The IS-LM Framework – Part 7

I am now using Friday’s blog space to provide draft versions of the Modern Monetary Theory textbook that I am writing with my colleague and friend Randy Wray. We expect to complete the text during 2013 (to be ready in draft form for second semester teaching). Comments are always welcome. Remember this is a textbook aimed at undergraduate students and so the writing will be different from my usual blog free-for-all. Note also that the text I post is just the work I am doing by way of the first draft so the material posted will not represent the complete text. Further it will change once the two of us have edited it.

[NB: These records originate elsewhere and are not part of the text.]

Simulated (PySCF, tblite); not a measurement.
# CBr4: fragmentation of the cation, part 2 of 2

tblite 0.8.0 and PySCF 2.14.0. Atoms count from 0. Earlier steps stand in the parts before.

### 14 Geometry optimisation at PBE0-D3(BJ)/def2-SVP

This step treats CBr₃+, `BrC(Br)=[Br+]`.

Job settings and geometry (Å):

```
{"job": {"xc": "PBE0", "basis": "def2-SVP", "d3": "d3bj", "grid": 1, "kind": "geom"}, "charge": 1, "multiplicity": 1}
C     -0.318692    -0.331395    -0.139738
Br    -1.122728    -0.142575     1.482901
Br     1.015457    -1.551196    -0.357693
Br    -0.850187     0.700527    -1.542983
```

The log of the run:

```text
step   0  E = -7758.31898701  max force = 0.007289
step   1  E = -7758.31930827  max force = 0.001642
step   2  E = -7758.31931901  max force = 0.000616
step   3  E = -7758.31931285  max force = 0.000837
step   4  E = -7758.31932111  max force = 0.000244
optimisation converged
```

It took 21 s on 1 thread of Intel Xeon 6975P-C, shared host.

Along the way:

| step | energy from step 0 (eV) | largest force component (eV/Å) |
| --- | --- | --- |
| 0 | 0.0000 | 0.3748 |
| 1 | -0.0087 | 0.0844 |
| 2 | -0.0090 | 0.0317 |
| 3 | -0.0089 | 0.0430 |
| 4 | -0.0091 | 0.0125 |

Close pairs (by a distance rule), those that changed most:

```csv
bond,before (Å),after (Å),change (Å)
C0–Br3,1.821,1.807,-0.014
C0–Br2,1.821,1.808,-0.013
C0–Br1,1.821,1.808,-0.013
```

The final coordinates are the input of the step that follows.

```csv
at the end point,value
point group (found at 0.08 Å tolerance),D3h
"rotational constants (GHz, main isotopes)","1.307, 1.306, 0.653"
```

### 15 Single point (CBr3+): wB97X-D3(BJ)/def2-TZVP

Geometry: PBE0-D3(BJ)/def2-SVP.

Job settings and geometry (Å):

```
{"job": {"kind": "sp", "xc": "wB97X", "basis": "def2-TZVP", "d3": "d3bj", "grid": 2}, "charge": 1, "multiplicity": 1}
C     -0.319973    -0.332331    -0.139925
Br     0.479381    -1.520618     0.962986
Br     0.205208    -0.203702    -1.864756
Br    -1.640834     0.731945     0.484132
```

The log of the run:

Previous Parts to this Chapter:

Chapter 16 – The IS-LM Framework

[PREVIOUS MATERIAL HERE IN PARTS 1 to 6]

16.7 Why we do not use the IS-LM framework

[PREVIOUS MATERIAL HERE IN PART 6]

Expectations and Time

Consider the role of the investment function in the derivation of the IS curve. Investment is said to be dependent on the interest rate (cost of funds) and, perhaps, output (via the accelerator affect).

While the IS-LM approach of John Hicks tried to represent, what he saw as the key elements of Keynes’ General Theory, it clearly left out issues relating to uncertainty and probability that Keynes saw as being crucial in the way long-term expectations were formed. Chapter 12 of the General Theory was devoted to this topic.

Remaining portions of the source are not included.